A brief history of LEGO and The Matrix, from movies to video games

The LEGO Group has celebrated the release of The Matrix Resurrections with a social media post, but it’s not the first time the brick has crossed paths with the sci-fi franchise.

While the company’s Instagram post probably wasn’t hinting at official sets based on The Matrix any time soon – although you never know – we don’t need to look too far back to find a time when one of the movie’s characters popped up in official LEGO media.

We’re talking specifically about Agent Smith, as portrayed by Hugo Weaving in the original trilogy of films, who first cameoed in LEGO The Lord of the Rings: The Video Game in 2012. You’ll need to look closely to spot him: he’s hiding in the background of a shot with Elrond (also portrayed by Weaving – see what they did there, etc.) in The Fellowship of the Ring.

He then appeared again in The LEGO Batman Movie and its accompanying story pack for LEGO Dimensions, bringing the franchise further into the fold under the LEGO Group’s partnership with Warner Bros. The rights for the LEGO movies have since passed on to Universal Pictures, however, so it’s unlikely any Matrix characters will appear in future films.

A rumoured list of franchises for the scrapped third year of LEGO Dimensions content, meanwhile, doesn’t include The Matrix – suggesting Agent Smith’s cameo was basically as far as that intellectual property was going to go in the franchise-hopping video game.

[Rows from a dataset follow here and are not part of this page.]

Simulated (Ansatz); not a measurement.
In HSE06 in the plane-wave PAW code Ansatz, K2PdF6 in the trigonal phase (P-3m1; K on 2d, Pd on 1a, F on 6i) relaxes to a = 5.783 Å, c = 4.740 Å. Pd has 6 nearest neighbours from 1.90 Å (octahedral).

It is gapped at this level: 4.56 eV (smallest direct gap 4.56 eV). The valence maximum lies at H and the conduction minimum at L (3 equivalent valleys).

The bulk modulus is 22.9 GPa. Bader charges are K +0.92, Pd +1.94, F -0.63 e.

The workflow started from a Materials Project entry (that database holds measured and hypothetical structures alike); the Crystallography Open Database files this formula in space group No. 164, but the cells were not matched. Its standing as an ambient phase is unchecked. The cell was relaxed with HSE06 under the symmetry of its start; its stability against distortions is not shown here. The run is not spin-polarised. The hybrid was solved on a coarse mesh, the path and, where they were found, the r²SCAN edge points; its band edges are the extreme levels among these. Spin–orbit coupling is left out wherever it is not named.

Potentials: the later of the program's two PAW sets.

But that doesn’t mean physical products are off the table altogether: the LEGO Group still has a working relationship with Warner Bros. for themes like Harry Potter and Batman. What might preclude it from making The Matrix sets is actually its stance towards R-rated movies, as recently re-emphasised to Brick Fanatics by LEGO for Adults Head of Product Gen Cruz.

“It will never be the case that we can do [a subject] because it’s okay for adults – if it’s not okay for kids, then that will definitely still be a no,” she said. “It will never be approved if it doesn’t pass through the more stringent rules that we have specific to our kids’ side of the business.”

The Matrix

All four of the mainline Matrix films are rated R in the US, or 15 in the UK, which would likely put them beyond the grasp of the LEGO Group – even with its new 18+ badge in mind. But hey, if we’re not getting official Matrix sets, there’s always the fan community to fill the void. That’s the beauty of LEGO: you can always do it yourself.

And plenty of fans have over the years, from stop-motion videos – like this bullet-time classic, which is full of the sort of nostalgic custom minifigures we were all assembling in the early ‘00s – to a fully-fleshed-out concept for a LEGO video game based on the first three Matrix films, along with the animated spin-off The Animatrix.

The Matrix Resurrections is in cinemas now, starring Keanu Reeves, Carrie-Anne Moss and Yahya Abdul-Mateen II.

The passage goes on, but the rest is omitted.